Wolf’s remarks soon made it clear that the GIM never had anything to do with Trotskyism. He said it had been a small group within the left wing of the SPD, advocating “democratic socialism”. When that no longer seemed possible with the SPD, many joined the newly formed Greens. There, Wolf claimed to have fought for a “third way” between the so-called “Realos” (realists) like Joschka Fischer, the future foreign minister, and the “Fundis” (fundamentalists) such as Jutta Dittfurth. He explained that his aim had always been to take “small steps without giving up on the big goal”. When the Realos increasingly predominated, he left the Greens to finally join the PDS in 1990.

Wolf’s career is exemplary of a whole layer of middle-class former left-wingers who were radicalised, superficially or otherwise, in the 1970s and today have absolutely nothing to do with leftist politics. They speak for a narrow, prosperous social layer that despises the working class and defends the capitalist system by any means available. Wolf himself is today a leading proponent of allegedly left-wing “Realpolitik”, and has been working with the SPD to enforce social cutbacks in Berlin for the last ten years.

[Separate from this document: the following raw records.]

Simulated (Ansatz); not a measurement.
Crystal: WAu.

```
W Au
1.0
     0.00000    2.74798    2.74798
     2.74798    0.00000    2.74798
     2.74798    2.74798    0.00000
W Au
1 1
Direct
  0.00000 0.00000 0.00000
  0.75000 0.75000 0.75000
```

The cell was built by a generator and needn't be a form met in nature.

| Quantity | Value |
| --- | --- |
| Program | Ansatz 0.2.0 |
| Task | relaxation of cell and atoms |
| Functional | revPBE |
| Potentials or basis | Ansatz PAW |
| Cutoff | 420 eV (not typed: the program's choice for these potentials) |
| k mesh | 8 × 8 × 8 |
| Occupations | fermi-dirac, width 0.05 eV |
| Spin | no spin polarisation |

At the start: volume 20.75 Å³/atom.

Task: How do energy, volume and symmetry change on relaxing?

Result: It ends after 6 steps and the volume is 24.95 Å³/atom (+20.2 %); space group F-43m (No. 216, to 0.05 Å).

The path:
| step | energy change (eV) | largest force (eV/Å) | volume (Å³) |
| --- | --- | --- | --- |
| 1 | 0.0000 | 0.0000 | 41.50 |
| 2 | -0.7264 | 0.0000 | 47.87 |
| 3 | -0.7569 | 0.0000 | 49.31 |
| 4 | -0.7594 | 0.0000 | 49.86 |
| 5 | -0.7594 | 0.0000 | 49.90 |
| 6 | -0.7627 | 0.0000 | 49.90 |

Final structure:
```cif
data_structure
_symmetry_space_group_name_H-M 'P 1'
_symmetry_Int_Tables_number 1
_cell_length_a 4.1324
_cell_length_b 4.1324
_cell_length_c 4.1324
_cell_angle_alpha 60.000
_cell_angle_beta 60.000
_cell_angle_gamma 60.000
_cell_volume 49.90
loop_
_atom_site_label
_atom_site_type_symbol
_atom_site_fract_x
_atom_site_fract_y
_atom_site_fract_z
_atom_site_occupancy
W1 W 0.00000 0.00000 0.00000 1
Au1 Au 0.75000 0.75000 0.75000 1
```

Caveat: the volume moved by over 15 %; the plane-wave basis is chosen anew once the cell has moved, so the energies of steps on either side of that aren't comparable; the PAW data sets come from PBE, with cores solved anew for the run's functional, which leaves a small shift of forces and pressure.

These “left projects”—as Liebich cynically calls them—were the focus of the next stage of the discussion. Liebich drew a parallel between Saarland, where Lafontaine was prime minister from 1985 to 1998, and Berlin. He said that the left had been confronted with a “disastrous budget situation” in both cases and had to do something to “save the day”. He was now interested in how these “projects” had been tackled and how Oskar Lafontaine, for example, managed to go down in history as “the saviour of the steel industry”. “How did you do it?”, he asked in a confidential tone.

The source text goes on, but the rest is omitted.